He is a recent graduate of the Morris County drug court program, and
in May was the keynote speaker at the latest graduation.

Escalation

Murphy said he has the type of competitive personality that never
shuts off.

"I never left the game on the field," he said. "I had all those
accolades and praises that came from hitting people. I put them on
the ground and I'd get praised for it. But I wouldn't leave that on
the field. I brought it with me to the street. The more I could hurt
people, the better I felt. I'd hurt your pride, your ego, that's what
I got my satisfaction from."

He stopped and said, "I'd beat you at football, and I'd drink you
under the table. There was no distinction between athletics and
non-athletics."

As a freshman in high school, a 300-pound athlete, Murphy said he
realized he could hold more liquor than anyone else because of his
body mass. And so he did, continuing a habit that took root when he
took his first drink at age 9.

There was liquor, then marijuana, then anything else.

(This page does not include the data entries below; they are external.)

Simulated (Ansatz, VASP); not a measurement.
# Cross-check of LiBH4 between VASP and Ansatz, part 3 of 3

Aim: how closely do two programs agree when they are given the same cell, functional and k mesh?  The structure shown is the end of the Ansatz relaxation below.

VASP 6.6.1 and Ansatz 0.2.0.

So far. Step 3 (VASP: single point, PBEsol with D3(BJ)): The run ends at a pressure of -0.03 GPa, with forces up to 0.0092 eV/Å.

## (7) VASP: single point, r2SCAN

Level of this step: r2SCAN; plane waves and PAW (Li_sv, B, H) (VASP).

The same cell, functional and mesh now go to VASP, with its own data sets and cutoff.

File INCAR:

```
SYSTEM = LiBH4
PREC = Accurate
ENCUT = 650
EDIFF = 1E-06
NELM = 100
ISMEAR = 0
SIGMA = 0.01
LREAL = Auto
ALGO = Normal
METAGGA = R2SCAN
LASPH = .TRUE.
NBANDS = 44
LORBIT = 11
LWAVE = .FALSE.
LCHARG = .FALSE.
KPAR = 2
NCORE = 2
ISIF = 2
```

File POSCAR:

"Everyone was doing something else, and after you drank as much as
you could, someone would say, try this, have some of this, want to
try it?" he said.

After an injured knee ended his football career as a freshman at
Jersey State College, he said the only thing he wanted to do was
drink and take drugs.

He said that coaches, advisers and his mother talked to him to no
avail. His mother told him he was wasting all his potential. "She
said I looked like walking death," he said.

He said it was the moment he recognized that he was an addict. It
wasn't an entirely an unpleasant admission.

"I'd say, 'it's fine. I'm taking care of it,' " Murphy said. "I'd use
all the lines you use to get your parents to back off."

For 10 years Murphy lived that life. He called them his years of
"twisted thinking."

'A Fine Conglomerate'

When you are addicted, he said, everything is fine.

"In addiction there is a constant barrage of drugs that you can't
control, impulses you can't control, and you don't feel sad any more
because you numbed yourself, so everything is always fine," he said.
"If you say it enough, you believe it. Then you get with addicts, and
they're fine, and you all agree you are all a fine
conglomerate."

"People are drinking as much as you are, and using as many drugs as
you are, and you say I can't have a problem because then we'd all
have a problem. And we all can't have a problem because there are too
many of us to have a problem. It's a mob mentality," he said.

Then along the way there is jail, a place Murphy visited again and
again over 10 years, mostly for drug possession and many small
offenses like a failure to appear for court. He never accumulated
enough time to send him to state prison, but knew well the inside of
the Morris County jail.

Jail is a school for addicts, he said. Graduate level
courses.

"It is taking all the same personalities and putting them in the same
room where they can think together," he said.

"Inside, you learn the system to better prepare to deal with it," he
said. "When they came to my house with a bench warrant for not
appearing, in jail I'd say, "why would I want to appear?' "

The jail expression, he said, is: "I'll pay up when they catch me."
Murphy said it means, "I'm going to run till they catch me. When they
get me I'll see what happens."

Twisted thinking, he said.

That negative outlook stops addicts from trying to get better, he
said.

"You never think you can get that far out on that edge, and once you
get there, you don't see that there is any way back," Murphy said.

The way back

The way back for Murphy began when his mother told him she wanted
nothing to do with him after he spurned an initial offer to join the
drug court program.

The one person who had supported him no matter what pulled
away.

"They didn't want anything to do with me. I was self-sufficient and
pretty much hell-bent on killing myself," Murphy said.

Then, he said, two old friends died. One, the namesake of his son
Eric, had returned from military service, and was getting ready to
marry his high school sweetheart, died from drugs, and the other,
Sgt. Ryan Doltz of Mine Hill, was a high school football teammate
who died in Iraq.

"He gave his life to defend his country," Murphy said. "I decided I
had to lick this."

He entered the drug court program and an intense six-month rehab
program.

"It was not relief. There was a lot I had to do to make up for lost
time," Murphy said. "I had to take a personal inventory. My counselor
required that I write an autobiography. I wrote about all the things
that had happened to me as a child, things I had not thought about
for years. When I look back, I see how ugly it made me look. It as a
lot of work to clean that up."

He said, "When my mom told me that I had to take this deal or she
would have nothing to do with me, that scared some sense into me.
Once I had a taste of sober living, I found the people in my life
were more directed, more conscious of things, and I realized I
wanted to be one of those people. They were happy, and I realized I
had not known happiness since the day I won that state
championship."

Ten years, Murphy said, is a long time to be that unhappy.